As I mentioned in my last post, today my dad turns another year older, another year wiser? He has always been on team ‘sponge cake’. I always thought sponge cake can seem a bit samey, what a typical dad choice. But why not do a variation on a classic cake, say Elderflower with Raspberries? It keeps me happy and he still gets his favourite on his special day. I have also never made a fat free sponge so that could be a new challenge for me too. I did have one problem that I tried to ignore in that it was an incredibly girly pink cake. We wondered whether this was the reason they came up with blue raspberry products – more fitting for a man? Thoughts? How else can they pull the colour blue from a raspberry?! Insanity?!
So the fat free sponge did taste pretty good and I can see why they are used for swiss rolls; they have a more chewy consistency, so in hindsight it would have been better in thinner layers. It would definitely roll easily, hard to break with this tough consistency. But all the same, brushed with a bit of syrup it can be dressed up; playing pretend in place of a normal, moist sponge.
Elderflower and Raspberry Fat Free Sponge:
4 eggs, separated
200g caster sugar
175g plain flour
zest of a lemon
1 tsp of lemon juice
1 tsp baking powder
Raspberry Curd (see https://georgienia.wordpress.com/2013/03/17/curd-your-enthusiasm/)
handful of raspberries
juice of half a lemon
tbsp caster sugar
50g butter, at room temperature
225g icing sugar
Grease and line a 20cm springform cake tin and preheat your oven to 180C.

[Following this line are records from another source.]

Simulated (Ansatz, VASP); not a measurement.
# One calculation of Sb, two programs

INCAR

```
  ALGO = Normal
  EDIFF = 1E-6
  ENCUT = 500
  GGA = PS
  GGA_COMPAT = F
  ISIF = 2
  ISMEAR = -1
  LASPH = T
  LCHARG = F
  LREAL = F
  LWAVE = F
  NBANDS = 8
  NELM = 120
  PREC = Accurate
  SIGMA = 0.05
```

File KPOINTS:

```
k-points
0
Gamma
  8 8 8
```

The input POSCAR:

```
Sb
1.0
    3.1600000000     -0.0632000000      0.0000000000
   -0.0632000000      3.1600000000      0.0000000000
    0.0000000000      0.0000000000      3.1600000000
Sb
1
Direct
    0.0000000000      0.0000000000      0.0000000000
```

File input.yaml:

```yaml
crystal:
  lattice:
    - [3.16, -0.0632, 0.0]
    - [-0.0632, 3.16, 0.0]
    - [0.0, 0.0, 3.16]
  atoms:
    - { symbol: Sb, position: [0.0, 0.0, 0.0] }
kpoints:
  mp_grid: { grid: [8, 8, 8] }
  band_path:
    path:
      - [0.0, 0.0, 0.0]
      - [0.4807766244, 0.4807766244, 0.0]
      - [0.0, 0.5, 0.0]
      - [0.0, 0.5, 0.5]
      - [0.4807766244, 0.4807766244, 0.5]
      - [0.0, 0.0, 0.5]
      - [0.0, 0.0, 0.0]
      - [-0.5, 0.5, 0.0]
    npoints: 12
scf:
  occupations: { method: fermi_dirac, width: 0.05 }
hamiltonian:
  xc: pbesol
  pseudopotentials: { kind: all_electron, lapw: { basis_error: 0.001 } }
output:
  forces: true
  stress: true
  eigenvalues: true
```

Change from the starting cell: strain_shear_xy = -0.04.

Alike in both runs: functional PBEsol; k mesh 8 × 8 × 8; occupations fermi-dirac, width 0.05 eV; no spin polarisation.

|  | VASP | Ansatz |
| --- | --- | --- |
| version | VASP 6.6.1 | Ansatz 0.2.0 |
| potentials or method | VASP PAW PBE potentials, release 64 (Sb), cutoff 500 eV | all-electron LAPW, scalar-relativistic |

Whisk the egg yolks and sugar together until they are light and fluffy and have increased in volume.
Then gradually sift in the flour, at this point the mixture will be stiff and if it appears to be like breadcrumbs you can add a dash of soya milk.
Next whisk up your egg whites until they form stiff peaks (I find that adding a drop of lemon juice, or a pinch of salt will make it easier for them to reach this point). Use a spoonful of the egg whites to loosen the rest of the cake batter. Then fold the rest of the whites in until just incorporated, followed by the baking powder.
Pour into your cake tin and bake for around 40 minutes, until golden brown and a knife comes out clean. (Every oven is different so be sure to keep an eye on it).
Allow to cool in the tin, then turn onto a wire cake rack.
Whilst waiting for it to cool you can get on with your buttercream icing.
In a small pan chuck in your raspberries, lemon juice and caster sugar and heat until the raspberries soften and you have a mushy, thinnish paste.
Then cream the butter, icing sugar and a spoonful of this raspberry puree together until you have a soft icing. Again if you find this is too stiff to spread on your cake you can add a small amount of soya milk (make sure you do tiny drops at a time as it is easier to add than to take away!).
When your cake is cool, cut it into three (or two if you’re not feeling brave – I wasn’t today). Brush the elderflower cordial on to each side of the sponge followed by the raspberry curd. Sandwich the layers together and spoon on your butter cream. Use a palette knife to smooth over. If you want a smooth finish fill a mug with boiling water and keep dipping your knife in before smoothing.
To decorate I used fresh raspberries and mint.
We actually had no mint in the house but in our garden however the mint was just beginning to peep out so I was mean and picked all their little baby leaves off and decided they looked pretty as a sort of classy and natural version of hundreds and thousands. I also felt the green allowed it to be a little manly, just a little…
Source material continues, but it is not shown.